Supply chains are increasingly dependent on digital technologies for tracking and managing inventory. Cyber-attacks on these systems can disrupt the flow of physical goods, leading to production delays and shortages. Meanwhile, power failures & internet downtime can disrupt the operation of digital systems, including data centres and cloud services. Without power & online capabilities, critical digital infrastructure may become inaccessible, leading to data loss, service interruptions, and financial costs.
The interdependencies between digital and physical risks amplify the need for business continuity plans. These robust strategies, procedures, and plans provide essential functions with the know how needed to maintain or quickly resume operations during & after digital & physical incidents.
Managing physical risk with IT data
This ability to bridge the gap between IT-related GRC activities and traditional GRC requirements can be leveraged to understand likelihood & severity physical risks. Various systems & applications used across the organisation collect and process vast amounts of data from a variety of sources – which can be analysed to identify patterns, anomalies, and potential risks in the physical environment. For example, abnormal temperature fluctuations in a data centre could result in the physical risk of fire, late payments in the accounting system could signify a cash flow risk, or failed customer deliveries or bad reviews could lead to a drop in sales.
Traditional risk management and compliance measures remain crucial in a digital age
Although business models are becoming more digital and relying on a variety of systems and applications to run their operations, traditional risk & compliance requirements should not be forgotten. Common GRC focus areas like safety regulations, supply chain governance, and the mitigation of operational failures remain fundamental in the digitally-enabled business world – and should not be overlooked in favour of emerging digital risks.
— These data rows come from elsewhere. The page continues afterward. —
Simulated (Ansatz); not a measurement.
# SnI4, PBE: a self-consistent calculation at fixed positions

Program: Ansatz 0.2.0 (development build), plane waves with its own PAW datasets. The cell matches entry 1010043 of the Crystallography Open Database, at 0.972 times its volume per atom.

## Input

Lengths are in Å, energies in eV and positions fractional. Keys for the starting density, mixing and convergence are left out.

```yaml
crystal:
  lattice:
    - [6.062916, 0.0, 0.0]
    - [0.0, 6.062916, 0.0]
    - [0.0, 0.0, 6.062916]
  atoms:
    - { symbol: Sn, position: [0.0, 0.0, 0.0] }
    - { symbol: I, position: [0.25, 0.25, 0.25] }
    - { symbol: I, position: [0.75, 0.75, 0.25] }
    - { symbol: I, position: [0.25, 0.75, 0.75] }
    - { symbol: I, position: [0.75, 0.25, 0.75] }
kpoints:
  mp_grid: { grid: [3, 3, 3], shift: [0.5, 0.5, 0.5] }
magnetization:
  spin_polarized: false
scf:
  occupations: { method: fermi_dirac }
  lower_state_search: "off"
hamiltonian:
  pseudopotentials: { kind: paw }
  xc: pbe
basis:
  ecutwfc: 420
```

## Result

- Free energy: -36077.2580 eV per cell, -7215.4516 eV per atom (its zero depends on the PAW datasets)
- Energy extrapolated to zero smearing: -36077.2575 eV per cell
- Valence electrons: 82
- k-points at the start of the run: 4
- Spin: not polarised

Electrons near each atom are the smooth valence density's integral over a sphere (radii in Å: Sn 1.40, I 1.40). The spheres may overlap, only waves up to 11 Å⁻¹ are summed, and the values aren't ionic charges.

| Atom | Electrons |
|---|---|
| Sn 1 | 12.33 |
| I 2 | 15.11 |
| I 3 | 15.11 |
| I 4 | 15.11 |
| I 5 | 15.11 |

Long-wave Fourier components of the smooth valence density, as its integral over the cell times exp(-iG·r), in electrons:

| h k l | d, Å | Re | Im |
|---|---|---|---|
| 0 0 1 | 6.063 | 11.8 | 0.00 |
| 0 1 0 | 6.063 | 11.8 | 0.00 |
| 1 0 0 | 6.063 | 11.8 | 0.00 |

Instead, digital GRC technologies should be leveraged by businesses to become more efficient at monitoring, identifying, and remediating both physical & digital risks and compliance failures. The API integrations available within GRC technology enable organisations to pull in vast amounts of data from other systems & data sources, enabling them to monitor risk & understand compliance violations in real time based on live data.
Digitalisation can provide a single source of truth that instantly notifies stakeholders of potential risks & incidents and continuously monitors progress.
By adopting a proactive, automated approach to risk management and compliance, businesses will mitigate the amplification of preventable physical incidents that can result in lost productivity, remediation costs, reputational damage, and legal liability. For example, monitoring physical risk using information that’s derived from the collation and analysis of digital data provides clarity around the cause of an incident in real-time- facilitating a proactive and timely response.
IT GRC: A unified approach
A unified approach to GRC can help an organisation operate seamlessly, ethically, and responsibly by recognising that these three critical functions are interrelated and whether physical or digital – they should be managed together. An IT GRC framework integrates governance, risk & compliance within an organisation to streamline processes, improve efficiency, and enhance decision-making – by understanding risk & compliance from both a digital and physical perspective.
An IT GRC programme will ensure digital risks are managed effectively, maintain compliance with data privacy laws & regulations, and guarantee IT infrastructure is fit for the future. GRC technology can provide a unifying platform for the successful implementation of IT GRC processes. Whether risks are digital or physical they still need to be logged in a risk register, have regular risk assessments, and require controls to reduce the risk. Similarly, whether laws, regulations and compliance obligations are related to IT security & data privacy or other business processes like HR, health & safety, or operations – a company still needs a comprehensive obligations register, compliance workflows, governance procedures, and timely policy reviews.
Managing both physical & digital risks & compliance obligations in the same platform provides a consolidated, single view across an organisation. GRC technology can fill the gaps left by entrenched siloed, disjointed approaches. Strengthening, rationalising, and combining these processes can help improve business performance and enhance decision-making.
Integrated GRC software to the rescue
Integrated GRC software empowers organisations to embrace the synergies between their digital and physical risk management requirements and compliance obligations by leveraging automated tools and processes, including:
Risk Management – Create multiple risk registers in the same platform to capture digital risks and physical risks separately and run combined reports to view risk holistically. Create customised risk assessment forms for each category of risk, ensuring the correct data is captured for both physical & digital risks. Set controls & perform control testing for both digital and physical risks centrally in the same platform.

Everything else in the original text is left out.